Exporting demux artifact error


(Chris Burgess) #1


I am trying to process my ITS sequencing reads; however, I’ve hit a couple of road blocks. It seems some of my samples did not get sequence well so I have a number of samples with very few reads which is breaking q2-itsxpress plugin. Since there is no way to filter a demux atrifact by number of sequences I have to export the demux artifact out then reimport it into qiime using a manifest. So here is my problem. when I export the demux artifact I have a few samples which export in 2 different sets of paired end files. I guess I am just trying to get to the bottom of this.

Here is what I am doing:

 qiime tools import \
  --type EMPPairedEndSequences \
  --input-path "${DIRPATH}READS/RAW1" \
  --output-path "${output}r1_sequences.qza"

qiime demux emp-paired \
  --i-seqs "${output}r1_sequences.qza" \
  --m-barcodes-file "${DIRPATH}READS/its_mappign_file_01.txt" \
  --m-barcodes-column BarcodeSequence \
  --p-rev-comp-mapping-barcodes \
  --o-per-sample-sequences "${output}r1_sequences_demux.qza"

qiime tools export \
  --input-path "${output}r1_sequences_demux.qza" \
  --output-path "${DIRPATH}dada2/qiime/temp"

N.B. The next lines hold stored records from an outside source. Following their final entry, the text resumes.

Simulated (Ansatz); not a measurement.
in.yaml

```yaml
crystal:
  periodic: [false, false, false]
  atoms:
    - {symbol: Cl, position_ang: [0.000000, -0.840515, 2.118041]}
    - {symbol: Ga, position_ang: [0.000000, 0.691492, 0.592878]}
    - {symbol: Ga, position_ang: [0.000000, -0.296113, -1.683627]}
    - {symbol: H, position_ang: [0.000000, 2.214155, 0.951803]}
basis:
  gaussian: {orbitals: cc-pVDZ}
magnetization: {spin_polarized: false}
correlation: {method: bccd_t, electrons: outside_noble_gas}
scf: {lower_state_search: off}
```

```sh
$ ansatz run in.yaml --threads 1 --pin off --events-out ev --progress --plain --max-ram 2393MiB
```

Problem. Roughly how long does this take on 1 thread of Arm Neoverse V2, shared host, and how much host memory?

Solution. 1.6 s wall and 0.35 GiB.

However, here is the problem:

(qiime2-2018.11) [[email protected]]$ qiime tools export \
>   --input-path "${output}r1_sequences_demux.qza" \
>   --output-path "${DIRPATH}dada2/qiime/temp"
Exported /home/roots/burgesch/Myrold_lab/Chris/Thesis/ITS/dada2/qiime/qiime2_its_r1_sequences_demux.qza as SingleLanePerSamplePairedEndFastqDirFmt to directory /home/roots/burgesch/Myrold_lab/Chris/Thesis/ITS/dada2/qiime/temp
(qiime2-2018.11) [[email protected]]$ ls -ltr "${DIRPATH}dada2/qiime/temp" | grep "1096"
-rw-r--r-- 1 burgesch roots_dept 3065170 Jan 31 13:06 NRCS1096_58_L001_R2_001.fastq.gz
-rw-r--r-- 1 burgesch roots_dept 2349277 Jan 31 13:06 NRCS1096_58_L001_R1_001.fastq.gz
-rw-r--r-- 1 burgesch roots_dept 2297699 Jan 31 13:54 NRCS1096_195_L001_R2_001.fastq.gz
-rw-r--r-- 1 burgesch roots_dept 2060455 Jan 31 13:54 NRCS1096_195_L001_R1_001.fastq.gz
-rw-r--r-- 1 burgesch roots_dept 2109629 Jan 31 13:55 NRCS0389_432_L001_R1_001.fastq.gz
(qiime2-2018.11) [[email protected]]$

We have 1 sample which exported at 2 different paired end reads. Any idea why this is happening? I think this is more of a bug than an error.


(Matthew Ryan Dillon) assigned thermokarst #2

(Matthew Ryan Dillon) #3

Hey there @Chris_Burgess!

This is on our radar!

Hmm, weird!

Would you be willing to share download links (can be in a DM to me) to look at:

  • ${output}r1_sequences.qza
  • ${output}r1_sequences_demux.qza
  • ${DIRPATH}READS/its_mappign_file_01.txt

Thanks! :qiime2:

(Matthew Ryan Dillon) unassigned thermokarst #4

(Chris Burgess) #5

Hi Matt,

Here are the files you asked for (they are kinda big). I also uploaded the demux summary file as well.


(Matthew Ryan Dillon) assigned thermokarst #6

(Matthew Ryan Dillon) #7

Hi @Chris_Burgess — unfortunately that download link doesn’t work for me - it is prompting me to sign in to your institution’s SSO.

(Matthew Ryan Dillon) unassigned thermokarst #8

(Chris Burgess) #9

Hi @thermokarst the link should work now. Let me know if it is too big and I’ll figure out a way of pruning down the sequencing files.

(Matthew Ryan Dillon) assigned thermokarst #10

(Matthew Ryan Dillon) #11

Pulled the files down, will take a peek shortly. Stay tuned!

(Matthew Ryan Dillon) #12

I have an idea — check out the timestamps above, the NRCS1096_58 files were written at 13:06, while the NRCS1096_195 files were written almost an hour later at 13:54 — I suspect you didn’t clean out your temp/ dir between export runs.

I pulled down your data and poked through — there is no evidence of NRCS1096_58 anywhere in these data — my best guess is that this file is left-over from a previous debugging run. What do you think?

(Matthew Ryan Dillon) unassigned thermokarst #13

(Chris Burgess) #14

Huh, I think you’re right @thermokarst! I also am not coming up with duplicates when I re export it. Thanks for the help!